You speak about creative fear and writer’s block. In your view, why is the first draft often the hardest stage for so many writers and screenwriters?
I think the first draft is so difficult because it is the stage where everything is still unknown. And the unknown is probably what scares us the most. You may have strong ideas, you may clearly see certain scenes, you may even feel that you understand your characters, but the moment you face a blank page, everything suddenly becomes fragile, or silly, or doesn’t make sense. You realize that, in practical terms, you don’t really have anything yet.
Let’s compare it to building a house. Imagine you come to the place where your dream home is supposed to be built, but you have no blueprint, no concrete, no bricks, no wood. Nothing. How are you supposed to build it? In real life nobody starts construction without some kind of plan, but with a screenplay, many writers do exactly that. They try to build the whole thing out of excitement, fear, instinct, and hope. Those things are important, but they are not the same as bricks, wood, or a blueprint.
In First Draft Survival Guide, I talk a lot about how to begin before the actual writing begins. I don’t think this stage is discussed enough in many screenwriting books. Writers are often told to start with a logline, but for some people, especially at the beginning, a logline can feel like torture. It forces you to define the story before you have truly discovered it.
I believe there are more natural and enjoyable ways to enter a story. One of them is to begin with images. Create a folder on your computer and start collecting pictures that resemble the world of your film: locations, characters, clothes, objects, streets, rooms, colors, faces. If you have two main characters, create separate folders for them. Start casting the film in your imagination. Look for actors who could play them. Think about where they live. Find images of their city, their apartment, the streets they walk through.
It may sound simple, but cinema is a visual art form, so it makes sense to start visually. And very often, while looking at these images, you suddenly begin to hear dialogue, imagine scenes, discover jokes, conflicts, details, relationships. You are not forcing the story anymore. You are inviting it to appear. That is only one example, of course. But for me, the main idea is this: the first draft becomes less frightening when you stop treating it as a test of your talent and start treating it as a process of discovery.

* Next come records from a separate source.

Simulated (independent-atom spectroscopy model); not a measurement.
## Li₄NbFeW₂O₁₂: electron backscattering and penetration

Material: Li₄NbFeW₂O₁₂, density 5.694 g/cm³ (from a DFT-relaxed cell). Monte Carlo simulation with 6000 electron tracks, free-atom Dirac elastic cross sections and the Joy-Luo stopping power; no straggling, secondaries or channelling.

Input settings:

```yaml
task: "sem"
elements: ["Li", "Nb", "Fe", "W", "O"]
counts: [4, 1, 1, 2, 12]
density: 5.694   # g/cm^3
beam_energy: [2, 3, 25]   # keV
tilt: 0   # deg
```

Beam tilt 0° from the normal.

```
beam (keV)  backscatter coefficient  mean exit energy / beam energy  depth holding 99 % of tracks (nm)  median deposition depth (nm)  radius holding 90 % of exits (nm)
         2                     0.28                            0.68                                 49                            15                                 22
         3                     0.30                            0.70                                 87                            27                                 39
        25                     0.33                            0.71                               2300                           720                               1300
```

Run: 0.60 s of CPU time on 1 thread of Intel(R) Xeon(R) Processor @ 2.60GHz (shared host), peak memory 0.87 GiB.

As a screenwriter, director, producer, and novelist, you move between different forms of storytelling. What changes in your creative process when you are writing a screenplay compared to a novel?
Honestly, the creative process is almost the same. It doesn’t really matter what I write — a novel or a screenplay. A story is still a story. As a writer, you need to understand the world, the characters, their intentions, the theme, the subtext. Basically, you need to dive into this new world, the one you are creating.
For me, it starts with research, and this stage is almost the same for a script or a book. I make questionnaires for myself, write bios for my characters, collect articles, images, books, references. The bigger the story, the more folders you have.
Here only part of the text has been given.